Skip to content

Add spiffe:svid selector#6865

Open
kfox1111 wants to merge 2 commits intospiffe:mainfrom
kfox1111:svid-selector
Open

Add spiffe:svid selector#6865
kfox1111 wants to merge 2 commits intospiffe:mainfrom
kfox1111:svid-selector

Conversation

@kfox1111
Copy link
Copy Markdown
Contributor

Pull Request check list

  • Commit conforms to CONTRIBUTING.md?
  • Proper tests/regressions included?
  • Documentation updated?

Affected functionality
When you setup a node alias, it is difficult to match the workload without carefully looking at the documenation of the particular node attestor and see what selectors are unique. This is very hard to automate.

Description of change
Allow easy automation by making the node svid always available as a selector.

When you setup a node alias, it is difficult to match the workload
without carefully looking at the documenation of the particular
node attestor and see what selectors are unique. This is very hard
to automate. Allow easy automation by making the node svid
always available as a selector.

Signed-off-by: Kevin Fox <Kevin.Fox@pnnl.gov>
@sorindumitru
Copy link
Copy Markdown
Collaborator

If you know the node SPIFFE ID can you not just create the registration entry with the parent id set to the node SPIFFE ID?

@kfox1111
Copy link
Copy Markdown
Contributor Author

If you know the node SPIFFE ID can you not just create the registration entry with the parent id set to the node SPIFFE ID?

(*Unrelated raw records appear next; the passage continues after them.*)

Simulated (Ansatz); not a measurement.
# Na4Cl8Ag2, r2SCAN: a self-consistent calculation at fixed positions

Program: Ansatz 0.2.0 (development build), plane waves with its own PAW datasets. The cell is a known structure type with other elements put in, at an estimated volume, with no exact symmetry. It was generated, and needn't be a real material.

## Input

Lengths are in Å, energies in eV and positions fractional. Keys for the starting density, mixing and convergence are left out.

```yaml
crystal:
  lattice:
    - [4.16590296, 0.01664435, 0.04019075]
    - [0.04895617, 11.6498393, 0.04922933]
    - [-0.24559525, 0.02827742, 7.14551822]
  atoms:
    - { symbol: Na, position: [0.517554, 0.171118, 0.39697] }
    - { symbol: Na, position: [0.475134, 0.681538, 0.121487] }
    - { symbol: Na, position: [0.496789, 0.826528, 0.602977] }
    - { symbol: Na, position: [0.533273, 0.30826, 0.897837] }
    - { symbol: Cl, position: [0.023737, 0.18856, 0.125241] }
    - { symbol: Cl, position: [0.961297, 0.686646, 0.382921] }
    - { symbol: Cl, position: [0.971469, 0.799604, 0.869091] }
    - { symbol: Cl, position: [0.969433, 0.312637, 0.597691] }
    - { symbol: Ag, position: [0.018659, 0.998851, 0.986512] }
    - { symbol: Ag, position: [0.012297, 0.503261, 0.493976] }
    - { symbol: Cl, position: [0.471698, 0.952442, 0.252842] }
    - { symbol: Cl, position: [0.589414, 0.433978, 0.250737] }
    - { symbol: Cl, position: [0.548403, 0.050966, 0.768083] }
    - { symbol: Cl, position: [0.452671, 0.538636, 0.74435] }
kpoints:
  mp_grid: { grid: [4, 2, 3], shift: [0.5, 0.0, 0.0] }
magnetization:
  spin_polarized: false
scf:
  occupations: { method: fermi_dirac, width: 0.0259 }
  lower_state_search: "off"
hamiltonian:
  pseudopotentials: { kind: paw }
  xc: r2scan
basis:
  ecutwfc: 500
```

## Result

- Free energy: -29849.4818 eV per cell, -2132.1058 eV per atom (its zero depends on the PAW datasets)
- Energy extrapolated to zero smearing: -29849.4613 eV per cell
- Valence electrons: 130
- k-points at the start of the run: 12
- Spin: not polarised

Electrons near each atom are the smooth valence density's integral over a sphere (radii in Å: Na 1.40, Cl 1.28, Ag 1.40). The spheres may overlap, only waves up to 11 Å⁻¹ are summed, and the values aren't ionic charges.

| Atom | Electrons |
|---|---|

No, because a node alias needs the parent id to be spiffe://<trustdomain>/spire/server.
workloads have parentid's that are node spiffe ids.

@sorindumitru
Copy link
Copy Markdown
Collaborator

@kfox1111 could you share an example of how this would be used?

@kfox1111
Copy link
Copy Markdown
Contributor Author

kfox1111 commented Apr 13, 2026

The exact use case is complicated, but reasonable. I'll try and lay it out

Say you want to use a stronger node attestor then the k8s one. For example, you want to attest with a TPM and are running them as VMs in the cloud. It is very hard before hand to determine what the TPM pubhash is going to be. let alone have a helper app understand that a node spiffeid of spiffe://<trustdomain>/spiffe/attestor/tpm/:xxx will map to seelctor tpm:pub_hash:xxx

for spire-controller-manager to map a pod (workload) to the parentid of the node it is on, it only has access to the k8s node document that the pod is running on. In addition, lots of properties of the node object are directly controllable by the node itself so are untrustworthy.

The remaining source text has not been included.